Kids jokes, do you have any?!


Question: I need very clean jokes like:
what do you call Batman and Robin after they get ran over by a steam roller?
Flatman and Ribbon!
thanks everyone!!


Answers: I need very clean jokes like:
what do you call Batman and Robin after they get ran over by a steam roller?
Flatman and Ribbon!
thanks everyone!!

A first grade teacher shared a number of well known proverbs with her pupils, asking them to complete the sentence. Their answers were surprisingly insightful:
As you shall make your bed so shall you... mess it up.
Better to be safe than... punch a 5th grader.
Strike while the... bug is close.
It's always darkest before... daylight savings time.
Never underestimate the power of... termites.
Don't bite the hand that... looks dirty.
A miss is as good as a... Mister.
You can't teach an old dog new... math.
An idle mind is... the best way to relax.
Where there's smoke, there's... pollution.
Happy the bride who... gets all the presents!
A penny saved is... not much.
Laugh and the whole world laughs with you, cry and... you have to blow your nose.
If at first you don't succeed... get new batteries.
You get out of something what you... see pictured on the box.
When the blind leadeth the blind... get out of the way."

Q. Why did the man put his money in the freezer?
A. He wanted cold hard cash!


Q. What did the porcupine say to the cactus?
A. "Is that you mommy?"


Q. What do you get when you cross a snowman with a vampire?
A. Frostbite.


Q. How do crazy people go through the forest?
A. They take the psycho path.


Q. What do prisoners use to call each other?
A. Cell phones.


Q. What do you get from a pampered cow?
A. Spoiled milk.


Q. Where do polar bears vote?
A. The North Poll


Q. What did Geronimo say when he jumped out of the airplane?
A. ME!!!


Q. Where do snowmen keep their money?
A. In snow banks.


Q. What's brown and sticky?
A. A stick.


Q. Why do sea-gulls fly over the sea?
A. Because if they flew over the bay they would be bagels!


Q. What dog keeps the best time?
A. A watch dog.


Q. Why did the tomato turn red?
A. It saw the salad dressing!


Q. What did the grape do when it got stepped on?
A. It let out a little wine!


Q. How do you make a tissue dance?
A. Put a little boogey in it!


Q. Where do bees go to the bathroom?
A. At the BP station!


Q. What did the judge say when the skunk walked in the court room?
A. Odor in the court.


Q. What did the water say to the boat?
A. Nothing, it just waved.


Q. What did the fish say when he swam into the wall?
A. Dam!

Q. Why don't skeletons fight each other?
A. They don't have the guts.

Q). Whats brown and sticky?

A). A stick.

Where did the snowman put his manoey?

in the snowbank!

go to yahoo kids to find more.

Jacksw you bastard you stole that from me!

Sorry I don't

Here are some:-
Two men were walking home after a party and decided to take a shortcut through the cemetery just for laughs.

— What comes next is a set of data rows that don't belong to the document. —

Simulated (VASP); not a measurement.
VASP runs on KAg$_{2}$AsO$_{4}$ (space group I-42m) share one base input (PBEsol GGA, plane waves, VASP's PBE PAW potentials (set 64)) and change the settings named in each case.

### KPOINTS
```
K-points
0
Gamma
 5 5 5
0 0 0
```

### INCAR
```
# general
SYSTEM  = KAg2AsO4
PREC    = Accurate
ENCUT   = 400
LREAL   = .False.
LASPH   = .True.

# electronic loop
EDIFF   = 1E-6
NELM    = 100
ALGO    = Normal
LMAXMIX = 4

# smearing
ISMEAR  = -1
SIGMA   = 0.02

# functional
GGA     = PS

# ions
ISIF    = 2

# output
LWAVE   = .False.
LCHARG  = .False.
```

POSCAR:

Right in the middle of the cemetery they were startled by a tap-tap-tapping noise coming from the misty shadows. Trembling with fear, they found an old man with a hammer and chisel, chipping away at one of the headstones.

"Holy cow, Mister," one of them said after catching his breath, "You scared us half to death, we thought you were a ghost! What are you doing working here so late at night?"

"Those fools!" the old man grumbled. "They misspelled my name!"







Why One Should Never Visit a Five Star Hotel...

Question: What would you like to have... Fruit juice, Soda, Tea, Chocolate, Milo, or Coffee?
Answer: Tea please.

Question: Ceylon tea, Herbal tea, Bush tea, Honey bush tea, Ice tea or green tea?
Answer: Ceylon tea.

Question: How would you like it? Black or white?
Answer: White

Question: Milk, Whitener, or Condensed milk?
Answer: With milk.

Question: Goat milk, Camel milk or cow milk
Answer: With cow milk please.

Question: Milk from Freeze land cow or Afrikaner cow?
Answer: Um, I'll take it black.

Question: Would you like it with sweetener, sugar or honey?
Answer: With sugar.

Question: Beet sugar or cane sugar?
Answer: Cane sugar.

Question: White, brown or yellow sugar?
Answer: Forget about tea just give me a glass of water instead.

Question: Mineral water or still water?
Answer: Mineral water.

Question: Flavored or non-flavored?
Answer: I'll rather die of thirst.

I dont understand why kids jokes are so lame and stupid but kids are actually funny.